LONDON: Former senior US political and national security figures have reiterated their support for an exiled Iranian opposition group, following a court verdict that found an Iranian diplomat guilty of plotting a terrorist attack against it.
They did so just hours after Assadollah Assadi — who tried to bomb a rally organized by the National Council of Resistance of Iran (NCRI) in Paris in 2018 — was sentenced to 20 years in jail by a Belgian court.
Tom Ridge, former US secretary of state for homeland security, urged governments worldwide to back the NCRI, which he regards as Iran’s government in waiting.
Speaking at an event hosted by the NCRI and attended by Arab News, he said: “The NCRI is an immediate threat to the repressive Iranian regime. It’s the largest, best organized and most popular democratic alternative to the regime, and over the years its advocacy for a peaceful, tolerant, democratic and non-nuclear Iran has attracted greater and greater internal support from the people of Iran, and greater international support.”
This support, Ridge added, was evidenced by the tens of thousands of people — including senior diplomats and politicians — who attended the 2018 rally targeted by Assadi.

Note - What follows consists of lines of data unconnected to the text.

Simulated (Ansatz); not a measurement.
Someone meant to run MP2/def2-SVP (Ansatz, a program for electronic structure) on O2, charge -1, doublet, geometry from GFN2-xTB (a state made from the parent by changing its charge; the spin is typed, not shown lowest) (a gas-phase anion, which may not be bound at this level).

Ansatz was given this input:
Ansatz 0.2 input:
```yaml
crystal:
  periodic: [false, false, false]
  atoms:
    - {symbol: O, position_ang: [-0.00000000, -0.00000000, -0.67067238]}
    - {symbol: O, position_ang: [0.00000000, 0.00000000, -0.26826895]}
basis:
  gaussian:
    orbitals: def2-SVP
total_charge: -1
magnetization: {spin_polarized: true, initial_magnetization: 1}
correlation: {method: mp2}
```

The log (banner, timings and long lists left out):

The NCRI “reflects the Iranian people’s hopes for freedom,” Ridge said. “Countries and their leaders should align themselves with the hopes of Iranian people for freedom — I’d call on them to recognize publicly the NCRI as the alternative to the existing regime.”
Col. Wesley Martin, who served alongside members of the NCRI’s sister organization, the People’s Mujahedin of Iran (MEK), while on anti-terrorism deployment to Iraq, said: “The failed 2018 attack was as much an attack on the freedoms of speech, worship, from want and from fear, as it was on the rally’s participants in Paris.”
He added: “The failed bombing once again emphasized Iran’s ruling extremists’ fear of the NCRI and MEK.”
These two groups, he said, continue to be the most significant threat to the regime in Tehran. When it feels threatened by the MEK or NCRI, Martin added, it resorts to oppression of Iranians within the country and terrorist attacks abroad — as the failed 2018 bomb plot showed.
Patrick Kennedy, a former member of the US House of Representatives, also joined the livestreamed event to celebrate Assadi’s conviction and voice his support for the NCRI.
“We’ve always known Iran to be behind numerous acts of terrorism, but today the evidence is overwhelming — today, the Iranian regime was caught red-handed,” he said.
Because of the hard evidence provided by Assadi’s guilty verdict, governments that still host Iranian embassies should “clean house” by ensuring all terrorist elements are removed, or shut them down, Kennedy added..
He, like Ridge and Martin, threw his support behind the NCRI, seeing it as the most legitimate Iranian opposition group, in no small part because of its capacity to threaten the regime’s legitimacy at home and abroad.
“We know that (the regime) saw an existential threat in … the MEK and the NCRI, because that’s who it was targeting,” Kennedy said.
The guilty verdict, he added, is as much an indictment of the regime as it is of Assadi and his three accomplices, and shows that “it’s time to support the NCRI as a legitimate opposition to the Islamic Republic.”
He said: “We must also call Iran what it is: A terrorist state that terrorizes not only Iranians but the people of the world.”